The Cloud Stove gives users deployment recommendations for their cloud applications. Application instances are derived from generic blueprints and enriched with the specific characteristics and requirements of the application to be deployed. Blueprints are generic application scaffolds that represent different application architectures to capture relevant differences in overall deployment strategies. Deployment recommendations are created by optimizing the use of available provider offerings with respect to the captured application specifications and requirements.
This user guide provides a brief overview of the current Cloud Stove features.
After signing in, you will see a list of all applications you have modeled in the Cloud Stove.
For new accounts, we create a sample Ruby on Rails application with Delayed Job for background workers and PostgreSQL as database backend.
The Cloud Stove comes with some predefined application templates so users can quickly start to generate deployment recommendations for common scenarios. Currently, there are three n-tier Web app templates available at http://app.thestove.io/templates:
- Ruby on Rails application with PostgreSQL Backend
- Python Django application with PostgreSQL Backend
- NodeJS Application with MongoDB Backend
These predefined applications include sensible default workload models. You can instantiate these applications to easily generate deployment recommendations for different scenarios.
Currently, you cannot create or modify templates using the AngularJS front end. Templates can, however, be changed directly on the Rails backend. In addition to the API, the backend has an HTML interface that allows you to directly modify applications, application templates, and their composition.
You can sign in to the backend service at https://api.thestove.io using your Cloud Stove account and see all applications that you have created, along with all available templates.
You can customize and configure various aspects of applications modeled with the Cloud Stove. Note: To preserve scenarios and recommendations generated so far, you should always create a copy of every application you want to modify.
To create a copy of an existing application, find it in the application list, and click on the application name to navigate to the application overview. Here, you will find a helpfully labeled 'Copy' button that will create a deep copy of the shown application, including all modeled components and dependencies. The copied application will have the same name as the original application plus a "[vn]" suffix.
Hit 'Edit' on the bottom of the screen to modify basic application information, such as name and description.
To add a component to an application, go to 'Ingredients', then 'New' in the top navigation bar or visit the new ingredient form directly. Enter name and description for your new component and set 'Parent' to the application the new component should be attached to.

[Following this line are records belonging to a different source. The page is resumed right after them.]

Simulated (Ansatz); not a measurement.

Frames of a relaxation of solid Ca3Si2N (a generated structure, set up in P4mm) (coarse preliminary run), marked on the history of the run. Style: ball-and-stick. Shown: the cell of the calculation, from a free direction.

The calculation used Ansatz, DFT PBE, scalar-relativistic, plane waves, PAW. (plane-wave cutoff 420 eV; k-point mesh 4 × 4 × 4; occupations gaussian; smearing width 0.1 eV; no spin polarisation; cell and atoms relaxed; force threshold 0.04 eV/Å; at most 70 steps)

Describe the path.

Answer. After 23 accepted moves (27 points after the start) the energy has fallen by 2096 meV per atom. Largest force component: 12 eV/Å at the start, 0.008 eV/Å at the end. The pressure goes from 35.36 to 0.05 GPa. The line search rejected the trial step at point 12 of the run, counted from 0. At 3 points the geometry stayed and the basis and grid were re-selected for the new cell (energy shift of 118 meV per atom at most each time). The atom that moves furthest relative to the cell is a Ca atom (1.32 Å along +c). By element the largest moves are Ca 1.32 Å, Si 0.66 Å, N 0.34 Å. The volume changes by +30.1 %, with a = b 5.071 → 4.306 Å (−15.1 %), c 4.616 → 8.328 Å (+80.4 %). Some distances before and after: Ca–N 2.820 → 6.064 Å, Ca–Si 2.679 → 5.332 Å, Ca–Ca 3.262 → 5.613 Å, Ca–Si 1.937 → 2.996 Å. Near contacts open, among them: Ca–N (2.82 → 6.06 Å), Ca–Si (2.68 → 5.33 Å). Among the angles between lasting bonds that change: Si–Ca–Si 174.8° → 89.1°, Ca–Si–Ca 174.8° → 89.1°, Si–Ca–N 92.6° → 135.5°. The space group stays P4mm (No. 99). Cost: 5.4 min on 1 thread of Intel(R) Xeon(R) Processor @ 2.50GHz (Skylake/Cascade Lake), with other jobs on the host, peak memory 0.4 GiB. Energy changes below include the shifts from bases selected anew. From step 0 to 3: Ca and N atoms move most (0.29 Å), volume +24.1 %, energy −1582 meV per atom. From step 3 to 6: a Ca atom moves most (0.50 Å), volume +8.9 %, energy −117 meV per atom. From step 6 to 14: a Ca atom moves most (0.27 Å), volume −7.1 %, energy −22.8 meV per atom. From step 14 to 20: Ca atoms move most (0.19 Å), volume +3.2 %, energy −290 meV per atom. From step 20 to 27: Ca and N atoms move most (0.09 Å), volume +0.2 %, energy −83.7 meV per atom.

Hit 'Save' to store the new component.
On the application detail screen, you see an overview of currently active constraints for an application. This overview includes dependency constraints. Dependency constraints represent interactions between components of your application.
As you see in the image above, the Rails app server interacts with the database master and slave components, and the worker only interacts with the database master.
Suppose we want to model the interaction between the job worker and the database slave components. To add this interaction as a dependency constraint, click the 'Delayed Job Workers' component to show the component detail screen. Then, hit 'Edit' on the bottom of the page. On the edit form, you can see and modify all data stored about this component. Towards the bottom of the page, click the 'Add Dependency Constraint' link.
Select the desired target component from the drop-down box and hit 'Save'. You can now go back to the application overview by clicking 'Application Root' at the bottom of the page to inspect the dependency constraint you just created.
Currently, regular users cannot modify templates. However, you can instantiate a template and modify the created application as described above.
In the application detail view, you can select components in the graphical overview at the top, and adjust workload parameters to suit your application in the form below. You can adjust several parameters, such as minimum CPU and RAM required to execute the component, expected number of users that can be served with minimum CPU and RAM, required memory for each additional user, as well as a parallelism factor that represents how much performance gain is expected for this component when increasing the number of available CPUs.
Go to the Recommendations view by either clicking the 'Recommendations' button on the top right of the application detail view, or using the link in the navigation panel on the left of the screen and selecting an application from the list.
At the top of the recommendations view, you see a graph with an overview of all deployment recommendations generated so far:
The graph will be populated with a small number of recommendations for the generated sample application. Please note that if you modified any of the workload parameters in the previous step, you might not see any recommendations yet.
Below the graph, you find the form to generate new recommendations.
Enter the desired number of users you want to generate deployment recommendations for and hit the 'Generate Recommendation' button. After a couple of seconds, the new recommendations show up in the overview graph and the recommendations list.
If you click on a recommendation in the list, you see a detailed description of the generated deployment recommendation next to the recommendation list (or below, depending on your browser window size). Here you can easily identify cost drivers for your application deployment and get a feel for how much each component will cost in production.
The pricing overview allows to filter and sort the compute resources. Use the dropdowns to filter by region and provider. Click on individual columns (e.g., Memory (GB)) to toggle sorting between ascending and descending.
Notice: Currently, provider data can only be updated in the backend by the admin user.
Login in the backend as admin@thestove.io
and navigate to /providers. Use the Update Provider Data
button to run all provider crawler and update their pricing information. Whenever you have updated the provider data, the admin user might hold outdated seeds. Therefore, you might want to hit the Update Admin Recommendation Seeds
to regenerate these outdated recommendations. You can always check the status of these jobs under /jobs.